If you’ve ever sat through a marketing agency’s pitch or seen an episode of Mad Men, you’d think that marketing is all about talking – pushing out clever messages so that people will buy whatever it is that you’re selling.
You’re right that there’s plenty of delivering messages through email, blog posts, paid adwords, Twitter, TV, radio, or print ads or whatever media reaches the buyer.
But there’s more to it than catchy taglines, ads, or social media campaigns.
For any of that talking to work, there needs to a lot of listening, too.
What should you be listening for?
When you’re marketing and selling, you’re obviously keenly alert to a few magic phrases, along the lines of “Yes, I’ll buy it!”
But there are a few other things to listen for as well:
- What problem are they trying to solve?
- How painful is that problem?
- Why is their existing solution failing?
Asking these questions, you’ll hear a lot about who’s buying and why.
But you can also listen for how they’re buying:
- Where are they looking for solutions?
- What are the selection criteria?
- What other solutions are they considering?
How should you be listening?
There are plenty of ways to listen to prospects and customers, from broad-based surveys to small, focus groups. Vendors selling software-as-a-service (SaaS) solution have the particular advantage of gathering input from customers directly within the product.
I’ve found that monthly, one-on-one interviews with several new customers are one particularly effective way of listening. The evaluation process is still fresh in their minds, and an open-ended conversation can reveal useful insights that might not surface in a survey.
Companies can conduct these interviews themselves, though there are certain advantages of having an outside party handle them. Customers don’t think you’re trying to sell them anything, and they might be more candid about what they liked or didn’t like when evaluating your solution. (I’d be happy to talk with you more about my experience with these one-on-one interviews.)

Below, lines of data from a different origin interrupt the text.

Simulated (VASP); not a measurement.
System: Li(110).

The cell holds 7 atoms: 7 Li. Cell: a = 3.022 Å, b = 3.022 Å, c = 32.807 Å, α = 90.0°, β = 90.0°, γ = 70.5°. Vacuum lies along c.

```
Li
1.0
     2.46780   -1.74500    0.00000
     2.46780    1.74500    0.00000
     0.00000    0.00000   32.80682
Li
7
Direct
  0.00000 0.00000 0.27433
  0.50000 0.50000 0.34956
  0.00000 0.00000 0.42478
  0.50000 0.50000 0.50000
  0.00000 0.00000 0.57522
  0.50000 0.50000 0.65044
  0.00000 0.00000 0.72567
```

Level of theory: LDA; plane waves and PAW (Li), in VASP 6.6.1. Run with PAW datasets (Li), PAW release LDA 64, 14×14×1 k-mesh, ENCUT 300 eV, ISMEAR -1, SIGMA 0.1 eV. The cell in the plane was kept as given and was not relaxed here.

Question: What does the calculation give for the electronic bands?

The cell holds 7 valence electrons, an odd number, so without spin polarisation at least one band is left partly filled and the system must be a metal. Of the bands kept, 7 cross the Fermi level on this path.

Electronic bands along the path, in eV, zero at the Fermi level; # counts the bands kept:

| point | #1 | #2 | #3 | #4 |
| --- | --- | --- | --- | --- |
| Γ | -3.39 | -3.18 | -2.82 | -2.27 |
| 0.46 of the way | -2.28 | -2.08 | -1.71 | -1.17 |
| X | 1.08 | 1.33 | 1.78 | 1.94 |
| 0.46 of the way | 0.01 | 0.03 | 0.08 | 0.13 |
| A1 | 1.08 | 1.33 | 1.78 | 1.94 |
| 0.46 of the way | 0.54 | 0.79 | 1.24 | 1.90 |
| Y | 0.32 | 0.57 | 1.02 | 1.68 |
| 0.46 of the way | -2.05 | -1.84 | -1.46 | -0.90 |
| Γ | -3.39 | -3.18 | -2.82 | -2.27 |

Listening isn’t a one-and-done process
Don’t confine your listening to an annual event. Relying on a periodic snapshot or using a single mechanism to learn what’s on the minds of prospects and customers means you’ll probably miss a lot. Markets change: different buyers emerge, new competitors come to market, evaluation criteria change, and new channels to reach buyers become important.
Whatever techniques you use, you should always be listening.
What do you do with all this listening?
The insights you glean from this listening should factor into what you say and where you say it. It should guide your messages and how you explain your value, and it should inform what channels and media you use to get in front of buyers.
In fact, a marketing plan that isn’t built on this kind of solid foundation – without a firm grasp on who’s buying, why, and how – is likely to fail. Marketing without listening is a big mistake.